When a real estate mortgage lapses due to non-payment of the amortization, the lending bank may foreclose on the property. The owner therefore has two optional courses of action: simply pay the outstanding amount and redeem the property; or sell the house then pay the outstanding balance, in order that he may derive something from the proceeds. When the first option is not possible, which is the better option, then the second option becomes vital. This is where the pre-foreclosure short-selling of the property becomes an avenue of benefit to the owner.

Pre-foreclosure is that time when the payments have not been paid, but the bank have not as yet initiated foreclosure proceedings to obtain the property and satisfy the mortgage. Short sales is when the bank is convinced to accept an amount less than that owed on the property, in order to liquidate the receivable quickly. Short-selling is thus very similar to buying off the mortgage from the bank, but at a ‘discounted’ rate.

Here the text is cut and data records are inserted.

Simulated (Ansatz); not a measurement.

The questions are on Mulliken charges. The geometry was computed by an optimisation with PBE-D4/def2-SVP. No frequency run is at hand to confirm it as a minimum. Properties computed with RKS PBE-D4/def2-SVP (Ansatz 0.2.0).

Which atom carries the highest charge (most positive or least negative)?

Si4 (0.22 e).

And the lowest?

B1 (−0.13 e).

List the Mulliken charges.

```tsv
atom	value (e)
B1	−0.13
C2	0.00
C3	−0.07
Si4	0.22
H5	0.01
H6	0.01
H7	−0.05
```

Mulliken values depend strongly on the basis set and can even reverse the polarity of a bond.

The present economic squeeze has accelerated the rate of foreclosures, or the number of people falling behind on their amortization payments are growing more and more each day. Most house mortgages lack equity since they were bought with creative loans, interest-only loans, or loaned 100 percent of the cost. If the property is sold prior to foreclosure the owner then obtains some equity on the proceeds to enable him to start a new life somewhere else.

Short-sales are most often performed by agents and brokers who deal directly with the bank. The brokers’ market consists of rehabilitation agents or real estate developers. Rehabilitation agents spruce up the property and sell to retail buyers, mostly homeowners in search of their first home or just transferred to the place. However, most retail buyers experience difficulty in getting loans to purchase their homes, so that market is tight at present.

According to Bent-Twyford, a broker doing short sales, the better market is the real estate developers. At least they have the necessary capital to perform the development on the property, either to lease them out as rental property or sell them. It is thus easier to sell to the real estate developers at the present times.

Short-selling benefits the real property owners in another way. If the mortgage is redeemed, no report of foreclosure is appended to the owner’s credit report. A foreclosure report pulls down the credit rating of an individual by as much as 175 points, which is considerable. If a short sale is consummated, the entry in the report may be ‘mortgage satisfied’, ‘satisfied by short sale’ or simply ‘satisfied’. Such an entry simply indicates the owner was able to redeem the mortgage, without specifying the method.

If you have a real estate mortgage in danger of being foreclosed, there are a number of caveats that are important. First, banks are in the business of lending, not accumulating property. Therefore they will do the best they can to be relieved of the property for foreclosure and liquidate the would-be asset. Short selling is one of the better ways of doing that, because all parties benefit. The bank disposes of the property in a profitable way (a significant percentage of the outstanding payable is interest charges and penalties that can be waived by the bank); the agent or broker earns something, while the owner gets some money out of the transaction and no negative entry in his credit report. This money would enable the owner to start somewhere with something, perhaps capital to buy a smaller house or invest in a business. The alternative would have been loss of the property without anything in return.